Why Not Knowing the Future is Our Greatest Comfort: A Reflection on Jan Struther’s “High Tide”
Imagine if you knew the exact moment you reached the absolute peak of your life’s happiness—and knew it was all downhill from there. Could you survive the weight of that certainty?

High Tide
Jan Struther
THIS knowledge at least is spared us: we cannot tell
When any given tide on the heart’s shore
Comes to the full.
The crown-wave makes no signal, does not cry–
“This is the highest. Mark it with a bright shell.
It will be reached no more.”
Few could endure
That knowledge, and not die.
It is better to be unsure.
Reflection
Jan Struther’s poignant poem, “High Tide,” serves as a quiet rebellion against our modern obsession with metrics and predictability. In a contemporary society driven by algorithms, data tracking, and five-year plans, we constantly crave certainty. We want to know exactly when we will reach our career peaks, our financial zeniths, or the height of our personal joy.
However, Struther reminds us that the human psyche is fragile. If we knew the exact moment our “crown-wave” broke upon the shore—the absolute pinnacle of our lives—the subsequent decline would be unbearable.
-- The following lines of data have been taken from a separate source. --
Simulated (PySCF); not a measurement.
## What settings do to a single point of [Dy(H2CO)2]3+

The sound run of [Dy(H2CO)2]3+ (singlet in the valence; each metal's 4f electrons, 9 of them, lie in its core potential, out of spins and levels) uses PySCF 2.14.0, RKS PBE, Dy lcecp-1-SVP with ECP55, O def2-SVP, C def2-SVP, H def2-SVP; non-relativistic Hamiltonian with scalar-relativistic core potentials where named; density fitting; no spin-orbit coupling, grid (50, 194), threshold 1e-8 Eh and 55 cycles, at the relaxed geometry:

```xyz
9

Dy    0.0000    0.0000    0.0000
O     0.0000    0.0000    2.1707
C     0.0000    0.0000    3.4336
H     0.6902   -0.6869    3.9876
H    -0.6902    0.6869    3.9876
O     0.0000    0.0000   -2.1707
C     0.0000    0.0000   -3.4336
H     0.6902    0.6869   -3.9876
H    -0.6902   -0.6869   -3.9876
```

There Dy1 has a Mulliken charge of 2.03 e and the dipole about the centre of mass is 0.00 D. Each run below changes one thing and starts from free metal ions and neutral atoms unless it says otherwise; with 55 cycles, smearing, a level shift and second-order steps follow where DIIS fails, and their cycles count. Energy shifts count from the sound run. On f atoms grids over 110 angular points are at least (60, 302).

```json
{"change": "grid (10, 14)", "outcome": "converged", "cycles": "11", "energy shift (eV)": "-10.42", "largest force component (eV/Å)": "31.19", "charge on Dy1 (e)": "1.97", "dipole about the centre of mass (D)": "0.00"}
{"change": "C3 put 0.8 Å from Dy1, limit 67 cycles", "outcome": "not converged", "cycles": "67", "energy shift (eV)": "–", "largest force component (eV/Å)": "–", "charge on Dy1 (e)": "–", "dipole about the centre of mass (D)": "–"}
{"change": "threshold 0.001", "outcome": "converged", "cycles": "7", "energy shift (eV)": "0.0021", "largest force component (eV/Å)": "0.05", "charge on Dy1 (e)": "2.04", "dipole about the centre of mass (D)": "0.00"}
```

In today’s fast-paced world, this poem is a gentle permission slip to embrace the unknown. The beauty of the human experience lies not in mapping out the tides of our emotions, but in simply living them. By remaining “unsure,” we protect our hope. Uncertainty is not a weakness to be cured by technology; it is the very buffer that allows us to look toward tomorrow with anticipation rather than despair.
As you read this poem, ask yourself:
If a “bright shell” could show you the absolute highest point of your life, would you truly want to find it, or is the mystery of tomorrow what keeps you moving forward?